Playing in the “Concorso Cineasti del presente” section, Paul Bo Rappmund’s Tectonics and Fang Song’s Memories Look at Me constitute two more major works at the festival. For those familiar with Rappmund’s Psychohydrography (2010), the James Benning understudy again applies his method of animated digital single frame photography, but this time applies it to images along the USA/Mexican border. The results are even more effective this time around, with compositions that bring out nature’s mocking of the arbitrariness of borders. Aesthetically gorgeous, Tectonics shows us a world that paints itself and makes that which we seemingly grasp, the daily cycle of things, strange to us. Some may recognize Fang Song from Hou Hsiao-Hsien’s 2007 masterpiece Flight of the Red Balloon. She writes, directs and stars in Memories Look at Me, a maturely directed family drama, miniscule in its scale but moving in its intimacy and expert naturalism. Some of her talents surely have been inherited from the work of Hou as well as Jia Zhangke, who also produced the film. Song’s long, still takes gather weight in their patience.

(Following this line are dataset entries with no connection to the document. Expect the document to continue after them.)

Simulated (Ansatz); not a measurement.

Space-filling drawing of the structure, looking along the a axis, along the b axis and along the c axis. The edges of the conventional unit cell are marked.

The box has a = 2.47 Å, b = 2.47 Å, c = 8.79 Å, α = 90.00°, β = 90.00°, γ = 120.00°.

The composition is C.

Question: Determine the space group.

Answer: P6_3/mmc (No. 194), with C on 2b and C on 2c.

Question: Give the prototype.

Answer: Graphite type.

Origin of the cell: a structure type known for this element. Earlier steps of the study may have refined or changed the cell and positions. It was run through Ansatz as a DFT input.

A memorable midnight screening took place at the Piazza Grande, of Ben Wheatley’s follow-up to last year’s rightly renowned Kill List. With the director in close proximity to me in the audience, in the cool night air of Locarno, I got to take in Sightseers, a refreshing viewing at roughly the halfway point of the festival. After Berberian Sound Studio, which was, as I wrote in the last post, a good film, I was nevertheless disappointed in the film’s lack of tension, and Wheatley assured me of his adeptness in this category. His bag of tricks is simple but he knows how to use it, and even if Sightseers does not even begin to approach the batshit insanity of Kill List, it’s another intense and strange addition to Wheatley’s oeuvre. Chris and Tina are the perfect, happy couple, embarking on a caravan road trip to check out a series of tourist attractions, but after one person they encounter ends up dead, something is clearly off, and when bodies continue to drop, this is all but confirmed—but why should that get in the way of such a pleasant vacation? This is another instance where keeping mum is in benefit of the reader, but suffice to say Sightseers is an ideal midnight movie, and an uncomfortably fun one at that.